But that changed with a visit from her cousin, a fisherman based at Otoshibe port in the Hokkaido town of Yakumo, six years ago. Yuki, 37, who later became her husband, described to her his worries as a fisherman on what he considered a “sinking ship.”

“When I listened to his story, I thought there may still be room for the fishing industry to grow,” Shiho explained during a recent interview. “I thought I may be able to commit to a new sales job, and dedicate myself to a new life.”

Yuki had been concerned about whether he would be able to continue his career. The fishing industry faces numerous challenges, including a depleted fish population caused by years of overfishing and rising ocean temperatures linked to climate change.

But when Shiho took him to a Tokyo department store, he was surprised to see the high prices people pay for the fish. He said he had been unaware of what happened to his hauls after they were handed over to the local fishery cooperative.

Yuki hoped to increase the value of his catches and cultivate a customer base to boost earnings, but he found himself short of ideas until Shiho decided to move to the struggling seaside town of Yakumo and work with him, drawing on her sales experience.

In April 2014, she helped Yuki launch a company, Funkawan Sengyo Oroshi Ryujinmaru, that delivered fresh seafood such as flounder, shrimp and crab caught in nearby waters directly to wholesalers, restaurants and consumers nationwide, and became its sales manager.

The company now supplies about 30 clients a month and earns ¥5 million a year.

Since then, Shiho’s life has become even busier as she makes pitches to restaurants and fish markets nationwide via social media, telephone and direct visits.

She also encouraged Yuki to process fish damaged in fishing nets, which were previously disposed of. She uses platforms such as Facebook to promote the processed products, which include salted dried fish and flathead flounder pickled with cherry leaves. The couple also document on social media their daily fishing activities as well as cooking methods and prices.

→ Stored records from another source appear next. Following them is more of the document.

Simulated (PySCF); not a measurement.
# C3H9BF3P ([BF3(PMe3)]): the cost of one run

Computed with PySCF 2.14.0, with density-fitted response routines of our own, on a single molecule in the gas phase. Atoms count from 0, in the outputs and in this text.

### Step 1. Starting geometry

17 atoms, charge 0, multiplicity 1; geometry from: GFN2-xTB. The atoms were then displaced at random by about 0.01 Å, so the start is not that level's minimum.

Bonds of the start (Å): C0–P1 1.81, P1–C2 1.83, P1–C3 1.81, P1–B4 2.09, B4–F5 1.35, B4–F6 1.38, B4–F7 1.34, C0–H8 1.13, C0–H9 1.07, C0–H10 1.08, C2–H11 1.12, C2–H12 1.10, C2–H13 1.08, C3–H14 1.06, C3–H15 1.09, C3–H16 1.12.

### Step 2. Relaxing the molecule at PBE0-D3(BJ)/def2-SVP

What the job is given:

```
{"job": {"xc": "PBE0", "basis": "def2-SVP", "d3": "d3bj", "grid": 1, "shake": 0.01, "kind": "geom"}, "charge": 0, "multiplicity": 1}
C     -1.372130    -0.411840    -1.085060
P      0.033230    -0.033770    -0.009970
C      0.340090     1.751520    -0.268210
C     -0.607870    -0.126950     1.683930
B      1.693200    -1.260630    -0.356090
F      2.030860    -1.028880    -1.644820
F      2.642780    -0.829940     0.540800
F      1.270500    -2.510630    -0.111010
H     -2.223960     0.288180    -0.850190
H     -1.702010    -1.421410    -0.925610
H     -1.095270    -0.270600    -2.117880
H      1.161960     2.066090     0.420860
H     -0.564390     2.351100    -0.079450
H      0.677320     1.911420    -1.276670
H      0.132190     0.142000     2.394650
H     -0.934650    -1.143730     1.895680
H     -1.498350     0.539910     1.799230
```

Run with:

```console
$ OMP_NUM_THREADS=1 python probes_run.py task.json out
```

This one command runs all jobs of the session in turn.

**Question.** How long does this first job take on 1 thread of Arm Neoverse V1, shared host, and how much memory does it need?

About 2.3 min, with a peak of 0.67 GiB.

When a potential customer shows interest in a particular post, Shiho contacts them directly and offers a trial purchase.

Thanks to her efforts, Ryujinmaru’s fish are widely used in izakaya (Japanese-style pubs) and French restaurants across the country. Processed items are also available via mail order and as gift sets at department stores in Hakodate on the southern tip of Hokkaido.

Kazuto Konishi, who runs a fish shop in Hakodate, said, “Thanks to the Tateokas, I can buy fresher fish of higher quality.” He noted the contrast with market auctions, where most fish lack the same freshness because the technique used to preserve their flavor is difficult to implement.

Takuya Shimotori, a chef at an izakaya with 75 seats in Tokyo operated by Fun Function Corp., said he receives fish from the Tateokas three times a week, and that some are a rarity in the capital.

“They are gaining popularity with customers,” he said.

However, it wasn’t smooth sailing at the start. Many in the male-dominated fishing industry resisted Shiho’s new approach. The backlash came mainly from local fishery cooperatives to which fishermen deliver their catches for sale.

“At first, I was asked ‘Why does a woman, a fisherman’s wife, do such things?'” Shiho said. Traditionally, the role of a fisherman’s wife has been to support her husband on the fishing boat, or wait for him at home while preparing meals, she said.

But Shiho felt women could stand out and draw attention precisely because they are rare in the fishing industry, have a knack for sales and networking, and have a keen eye for seeing angles typically overlooked by fishermen in the business, she said.

“I feel women’s viewpoints and ideas are really great,” Yuki said. “I previously just grilled or simmered fish, and never thought about making dishes that are easy for children to eat or those that could help shorten cooking times.”

The couple believe more women should work in the fishing industry. Shiho has become a member of a government initiative set up in November 2018 to help open the industry to women. As of December, 51 women had joined the project.

Although it took time, even the old guard local fishery cooperative has embraced Shiho’s new business and her efforts to change the industry after seeing many fishermen boost their earnings with her help.

“I think (what Shiho is doing) will spread from now on,” said Kazuhiro Kamada, a senior director of the Otoshibe fishery cooperative. “It is important for fishermen to circulate this information by themselves.”

Last April, to continue bringing fresh fish to consumers despite recent changes in the sea environment and declining fish bounties, the Tateokas and some local young fishermen set up Ezo Shinsen Gumi, an organization that encourages fishermen to get more involved in promoting their products and to start new businesses.

Yosuke Kakemura, a fisherman in Otoshibe, said he was inspired by such activities as Shiho using social media to depict the fishermen’s lives.

Yuta Hirai, who is engaged in sea urchin cultivation near Otoshibe, said he had thought about quitting amid slumping earnings before meeting Shiho, who advertised his sea urchins through Facebook.

“At first, I was embarrassed to use Facebook as people always put out a good image of themselves, but I was delighted to see comments from an izakaya about the reactions of consumers who ate my products,” Hirai said. “I felt for the first time in years that it’s fun to be a fisherman.”

In the future, Shiho hopes to work together with locals to develop fishing tourism businesses, allowing visitors to eat fresh seafood on boats and see fishermen unload their hauls, to attract even more people, including visitors from abroad.

As a mother, Shiho said it is hard to imagine her children wanting to earn a living in the current fishing industry. But she is hopeful that they, as well as other young people, will take up the mantle and see it thrive once again.

Holding her youngest son, a 3-year-old, in her arms, Shiho said, “I hope to establish a new form of business, and show children that we are enjoying fishing and are able to earn money through it, so that they want to inherit the business in the future.”